China’s energy plan to reduce coal to 60% and use more Russian natural gas

China’s National Development and Reform Commission (NDRC) is talking about prospective national carbon market formation by 2016, with potential coverage upwards of 4 billion MTCO2. According to official NDRC estimates, a national carbon market in China could reach an aggregate value of $65 billion by 2020.

In March 2016, China is expected to announce its next five year energy plan. The fundamental levels of China’s coal consumption will continue along absolute increases, China’s National Energy Administration (NEA) Planning Board Division nonetheless recommended that the 13th Five Year Plan contain a 60% coal consumption target by 2020—a sizable decrease from 67% in 2013.

China has outlined the 13th Five-Year Plan (2016-2020) on energy, which will increase offshore oil and gas exploration and raise output targets of renewables, especially wind and solar power, according to a senior official with the National Energy Administration.

The country’s total wind power installed capacity will reach 200 million kilowatts by 2020, doubling the 12th Five-Year plan period’s level, and solar power will be quintupled to more than 100 million kilowatts compared with the target during the 12th Five-Year plan period.

China’s shale gas production in 2014 will surpass 1.5 billion cubic meters, 7.5 times that of 2013, an energy expert predicted on Tuesday.

Jiang Xinmin, a researcher with the Energy Research Institute under the National Development and Reform Commission, the country’s top economic planner, also predicted that China’s shale gas production would top 6.5 billion cubic meters in 2015.

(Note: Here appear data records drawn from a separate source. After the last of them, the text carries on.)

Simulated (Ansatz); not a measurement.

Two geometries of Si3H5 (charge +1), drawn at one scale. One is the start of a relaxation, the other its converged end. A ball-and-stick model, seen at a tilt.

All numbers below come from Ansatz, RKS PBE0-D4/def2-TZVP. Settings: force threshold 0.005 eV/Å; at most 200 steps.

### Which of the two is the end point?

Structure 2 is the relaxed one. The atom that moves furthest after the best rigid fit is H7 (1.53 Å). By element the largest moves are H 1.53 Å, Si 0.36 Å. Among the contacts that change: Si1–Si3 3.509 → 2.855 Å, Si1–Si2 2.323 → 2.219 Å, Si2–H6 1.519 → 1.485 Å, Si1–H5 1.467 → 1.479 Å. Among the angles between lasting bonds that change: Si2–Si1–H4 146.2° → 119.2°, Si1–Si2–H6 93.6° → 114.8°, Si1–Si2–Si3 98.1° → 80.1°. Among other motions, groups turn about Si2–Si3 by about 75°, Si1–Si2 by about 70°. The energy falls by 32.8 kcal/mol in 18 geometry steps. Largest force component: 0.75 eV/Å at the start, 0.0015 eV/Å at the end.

Based on the current pace of development, overall shale gas output will rise to 15 Bcm/year by 2017, before hitting 30 Bcm/year by 2020. China has slashed its official target for shale gas production in the medium term by up to a third and now expects to achieve 30 billion cubic meters of output by 2020.

US gas production gained 25% over from 2007 to 2012 to reach 681 bcm.

Worldwide proven gas reserves are estimated at around 190 trillion cubic metres (tcm) or about 56 times current annual global gas production. However, recoverable gas resources, i.e. volumes that analysts are confident will be discovered or technology developed to produce them, are much larger, with recoverable conventional resources estimated at around 400 tcm. Recoverable unconventional resources are slightly lower. Altogether, this would last around 220 years, based on current rates of gas consumption.

Gazprom CEO Alexei Miller said that Russia’s gas deliveries to China may shortly rise to 60 and even 100 billion cubic meters a year.

The $400 billion contract signed between Gazprom and China’s CNPC in May 2014 envisages the delivery of 38 billion cubic meters of natural gas to China annually for a period of 30 years.

The Power of Siberia gas pipeline estimated at $21.3 billion is intended to pump 61 billion cubic meters of natural gas annually and will stretch over a distance of 3,968 km (2,465 miles).

The first stage envisages the construction of the Yakutia-Khabarovsk-Vladivostok trunk gas pipeline. During the second stage, the Irkutsk gas production center based on the Kovykta deposit will be connected with the Yakutia center based on the Chayanda field.
The gas pipeline’s first stage is scheduled to be commissioned in 2017.

The Chayanda oil and gas condensate field in the Lensky district of Yakutia was discovered in 1989. The field, one of Russia’s largest undeveloped deposits, holds about 1.45 trillion cubic meters of natural gas and 93 million tons of liquid hydrocarbons. The field is expected to produce up to 25 billion cubic meters of natural gas and at least 1.5 million tons of oil annually.

The Kovykta gas condensate deposit discovered in 1987 is located in the north of the Irkutsk Region. The deposit’s reserves are estimated at 1.9 trillion cubic meters of natural gas, 2.3 billion cubic meters of helium and 115 million tons of liquid gas condensate.